New York(CNN Business) Deutsche Bank's anti-money laundering specialists once recommended that transactions involving entities controlled by President Donald Trump and his son-in-law, Jared Kushner, be reported to a US agency that investigates financial crimes, according to a new report in the New York Times.
The Times reports that Deutsche Bank employees flagged the transactions in 2016 and 2017, and that at least one of the reports involved the Donald J. Trump Foundation, which is now defunct.
Executives at Deutsche Bank rejected the advice of their specialists, according to the Times, which reported that the recommendations were never filed with the Treasury Department's Financial Crimes Enforcement Network.
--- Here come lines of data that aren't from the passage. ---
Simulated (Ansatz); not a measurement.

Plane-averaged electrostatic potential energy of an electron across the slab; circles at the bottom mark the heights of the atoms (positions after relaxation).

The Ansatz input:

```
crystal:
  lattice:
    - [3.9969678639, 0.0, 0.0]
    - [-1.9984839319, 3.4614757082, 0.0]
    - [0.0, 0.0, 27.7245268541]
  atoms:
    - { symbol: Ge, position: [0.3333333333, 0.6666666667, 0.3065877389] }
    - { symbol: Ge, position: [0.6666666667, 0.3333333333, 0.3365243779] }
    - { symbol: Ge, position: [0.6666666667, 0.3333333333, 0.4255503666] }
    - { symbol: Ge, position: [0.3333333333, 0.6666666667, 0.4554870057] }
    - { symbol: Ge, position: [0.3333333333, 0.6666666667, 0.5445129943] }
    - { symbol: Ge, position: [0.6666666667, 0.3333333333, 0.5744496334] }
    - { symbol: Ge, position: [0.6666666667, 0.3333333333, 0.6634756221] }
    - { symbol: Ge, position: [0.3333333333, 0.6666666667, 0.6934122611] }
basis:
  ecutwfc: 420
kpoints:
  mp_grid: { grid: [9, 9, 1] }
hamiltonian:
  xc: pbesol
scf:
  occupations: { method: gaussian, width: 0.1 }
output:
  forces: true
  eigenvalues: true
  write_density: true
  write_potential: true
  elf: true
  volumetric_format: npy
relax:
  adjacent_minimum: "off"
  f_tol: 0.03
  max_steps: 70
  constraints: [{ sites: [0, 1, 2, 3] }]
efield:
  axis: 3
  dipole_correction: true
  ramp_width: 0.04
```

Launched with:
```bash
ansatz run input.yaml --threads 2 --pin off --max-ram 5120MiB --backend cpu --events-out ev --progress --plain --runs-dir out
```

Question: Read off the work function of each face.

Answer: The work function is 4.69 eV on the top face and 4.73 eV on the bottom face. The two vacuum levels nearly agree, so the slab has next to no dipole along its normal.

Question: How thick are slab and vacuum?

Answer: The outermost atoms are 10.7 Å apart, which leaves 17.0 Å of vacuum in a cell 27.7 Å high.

The Times, which spoke with five current and former Deutsche Bank employees, also said the nature of the transactions "was not clear," though the newspaper added that at least some of them involved "money flowing back and forth with overseas entities or individuals, which bank employees considered suspicious."
The report says the red flags raised by employees "do not necessarily mean the transactions were improper."
The report is significant in part because Deutsche Bank has been one of the few big banks willing to lend money to the Trump Organization in recent years. Trump's businesses have borrowed more than $300 million from Deutsche to finance a golf course in Florida and hotels in Chicago and Washington, according to financial disclosures and public filings from 2012 to 2015.
CNN Business could not immediately verify any of the claims in the Times report.
Deutsche Bank told CNN Business in an emailed statement Sunday: "We have increased our anti-financial crime staff and enhanced our controls in recent years and take compliance with the AML/BSA laws very seriously. An effective AML program requires sophisticated transaction screening technology as well as a trained group of individuals who can analyze the alerts generated by that technology both thoroughly and efficiently."
"At no time was an investigator prevented from escalating activity identified as potentially suspicious. Furthermore, the suggestion that anyone was reassigned or fired in an effort to quash concerns relating to any client is categorically false," the statement said.
The Times reported that several employees said the bank criticized them after they complained about the bank's anti-money laundering process.
The Kushner Companies said in a statement: "The New York Times tries to create scandalous stories which are totally false when they run out of things to write about."
Spokespeople for the Trump Organization and the Treasury Department did not immediately respond to a request for comment from CNN Business.
A Trump Organization spokesperson told the Times that the company had "no knowledge of any 'flagged' transactions with Deutsche Bank." A Kushner companies spokesperson told the newspaper that "any allegations regarding Deutsche Bank's relationship with Kushner Companies which involved money laundering is completely made up and totally false."
The relationship between Trump and Deutsche Bank has been scrutinized in recent weeks. Last month, Trump, three of his children and his business sued Deutsche Bank and Capital One to block them from turning over financial records to congressional committees that have issued subpoenas for the information.